Custom Datasets & Advanced Augmentation¶
Comprehensive examples for advanced dataset handling and augmentation strategies with HuggingFace models.
See also: Data Loading Guide for general data loading concepts and Transforms Guide for transform configuration.
Overview¶
Learn how to work with custom image datasets, implement advanced augmentation techniques, handle imbalanced data, and perform multi-label classification.
What This Example Covers¶
- Custom dataset loading - Folder structure, CSV manifests
- Advanced augmentation - AutoAugment, RandAugment, TrivialAugment
- Imbalanced datasets - Weighted sampling, focal loss
- Multi-label classification - BCEWithLogitsLoss, sigmoid activation
- Data validation - Quality checks and corruption detection
- Best practices - Production-ready data pipelines
Loading Custom Datasets¶
ImageFolder Format¶
from autotimm import ImageDataModule
# Directory structure:
# dataset/
# train/
# class1/
# img1.jpg
# class2/
# img2.jpg
# val/
# class1/
# class2/
data = ImageDataModule(
data_dir="/path/to/dataset",
image_size=224,
batch_size=32,
num_workers=4,
)
data.setup("fit")
print(f"Classes: {data.num_classes}")
CSV Manifest¶
import pandas as pd
from torch.utils.data import Dataset
from PIL import Image
class CSVDataset(Dataset):
def __init__(self, csv_path, transform=None):
self.df = pd.read_csv(csv_path)
self.transform = transform
def __getitem__(self, idx):
row = self.df.iloc[idx]
image = Image.open(row['image_path']).convert('RGB')
if self.transform:
image = self.transform(image)
return image, row['label']
# CSV format:
# image_path,label
# /data/img001.jpg,0
# /data/img002.jpg,2
Advanced Augmentation¶
TrivialAugment (Recommended)¶
import torchvision.transforms as T
transform = T.Compose([
T.Resize(256),
T.RandomCrop(224),
T.TrivialAugmentWide(), # Simple and effective!
T.ToTensor(),
T.Normalize(mean=[0.485, 0.456, 0.406], std=[0.229, 0.224, 0.225]),
])
Best default choice: Simple, effective, no hyperparameters.

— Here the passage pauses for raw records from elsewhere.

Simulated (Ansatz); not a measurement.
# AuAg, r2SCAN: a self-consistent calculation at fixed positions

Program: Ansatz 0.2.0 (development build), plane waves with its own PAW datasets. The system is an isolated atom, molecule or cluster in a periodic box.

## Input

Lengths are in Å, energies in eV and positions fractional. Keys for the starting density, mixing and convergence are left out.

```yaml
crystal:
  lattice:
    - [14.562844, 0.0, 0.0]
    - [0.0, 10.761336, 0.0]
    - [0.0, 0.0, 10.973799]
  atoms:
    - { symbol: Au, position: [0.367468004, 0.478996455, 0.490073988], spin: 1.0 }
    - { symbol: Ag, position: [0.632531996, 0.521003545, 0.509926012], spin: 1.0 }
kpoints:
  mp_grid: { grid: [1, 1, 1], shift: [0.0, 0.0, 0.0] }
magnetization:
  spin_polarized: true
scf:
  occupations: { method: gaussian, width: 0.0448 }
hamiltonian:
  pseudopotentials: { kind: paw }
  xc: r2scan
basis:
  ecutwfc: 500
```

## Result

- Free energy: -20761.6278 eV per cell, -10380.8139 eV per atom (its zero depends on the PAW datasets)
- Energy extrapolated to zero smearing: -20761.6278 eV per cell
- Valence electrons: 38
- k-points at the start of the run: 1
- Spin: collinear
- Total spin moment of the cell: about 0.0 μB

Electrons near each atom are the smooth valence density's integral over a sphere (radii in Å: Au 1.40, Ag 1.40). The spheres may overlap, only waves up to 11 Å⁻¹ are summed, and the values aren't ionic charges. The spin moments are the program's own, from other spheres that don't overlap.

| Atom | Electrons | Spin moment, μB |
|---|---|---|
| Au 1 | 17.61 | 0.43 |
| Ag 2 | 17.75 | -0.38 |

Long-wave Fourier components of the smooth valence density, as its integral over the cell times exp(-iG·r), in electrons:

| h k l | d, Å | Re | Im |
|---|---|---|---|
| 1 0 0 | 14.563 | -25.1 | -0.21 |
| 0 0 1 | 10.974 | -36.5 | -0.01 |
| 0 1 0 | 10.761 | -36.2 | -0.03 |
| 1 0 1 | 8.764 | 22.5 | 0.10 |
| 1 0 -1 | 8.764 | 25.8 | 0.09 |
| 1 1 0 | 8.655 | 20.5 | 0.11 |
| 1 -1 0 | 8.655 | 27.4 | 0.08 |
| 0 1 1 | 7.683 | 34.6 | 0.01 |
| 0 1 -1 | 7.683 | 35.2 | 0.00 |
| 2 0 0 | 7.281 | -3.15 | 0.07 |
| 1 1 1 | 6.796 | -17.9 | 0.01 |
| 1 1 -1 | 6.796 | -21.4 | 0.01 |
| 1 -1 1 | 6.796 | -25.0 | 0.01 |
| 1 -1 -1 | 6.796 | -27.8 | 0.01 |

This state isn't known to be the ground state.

RandAugment (Fine Control)¶
transform = T.Compose([
T.Resize(256),
T.RandomCrop(224),
T.RandAugment(num_ops=2, magnitude=10), # N=2, M=10
T.ToTensor(),
T.Normalize(mean=[0.485, 0.456, 0.406], std=[0.229, 0.224, 0.225]),
])
Parameters:
num_ops: Number of augmentations (typically 2-3)magnitude: Strength (0-30, typically 9-10)
AutoAugment (Learned Policies)¶
transform = T.Compose([
T.Resize(256),
T.RandomCrop(224),
T.AutoAugment(policy=T.AutoAugmentPolicy.IMAGENET),
T.ToTensor(),
T.Normalize(mean=[0.485, 0.456, 0.406], std=[0.229, 0.224, 0.225]),
])
Policies:
IMAGENET,CIFAR10,SVHN
MixUp & CutMix¶
from autotimm.data.mixup import Mixup
mixup_fn = Mixup(
mixup_alpha=0.2, # MixUp α
cutmix_alpha=1.0, # CutMix α
prob=0.5, # Application probability
num_classes=10,
)
# In training loop
for images, labels in train_loader:
if training:
images, labels = mixup_fn(images, labels)
outputs = model(images)
loss = criterion(outputs, labels)
Handling Imbalanced Data¶
Weighted Random Sampling¶
from torch.utils.data import WeightedRandomSampler
import numpy as np
# Compute weights
class_counts = np.bincount(train_labels)
class_weights = 1. / class_counts
sample_weights = class_weights[train_labels]
# Create sampler
sampler = WeightedRandomSampler(
weights=sample_weights,
num_samples=len(sample_weights),
replacement=True,
)
# Use with DataLoader (no shuffle!)
train_loader = DataLoader(train_dataset, batch_size=32, sampler=sampler)
Focal Loss¶
class FocalLoss(nn.Module):
def __init__(self, alpha=0.25, gamma=2.0):
super().__init__()
self.alpha = alpha
self.gamma = gamma
def forward(self, inputs, targets):
ce_loss = F.cross_entropy(inputs, targets, reduction='none')
pt = torch.exp(-ce_loss)
focal_loss = self.alpha * (1 - pt) ** self.gamma * ce_loss
return focal_loss.mean()
model = ImageClassifier(
backbone="hf-hub:timm/resnet50.a1_in1k",
num_classes=10,
loss_fn=FocalLoss(alpha=0.25, gamma=2.0),
)
When to Use Each¶
- Mild imbalance (1:10): Weighted sampling
- Severe imbalance (1:100): Focal loss + sampling
- Very severe (1:1000): Resample + augmentation + focal loss
Multi-Label Classification¶
import torch.nn as nn
# Dataset with multi-hot labels
class MultiLabelDataset(Dataset):
def __getitem__(self, idx):
image = self.images[idx]
# Convert label list to multi-hot vector
label_vector = torch.zeros(self.num_classes)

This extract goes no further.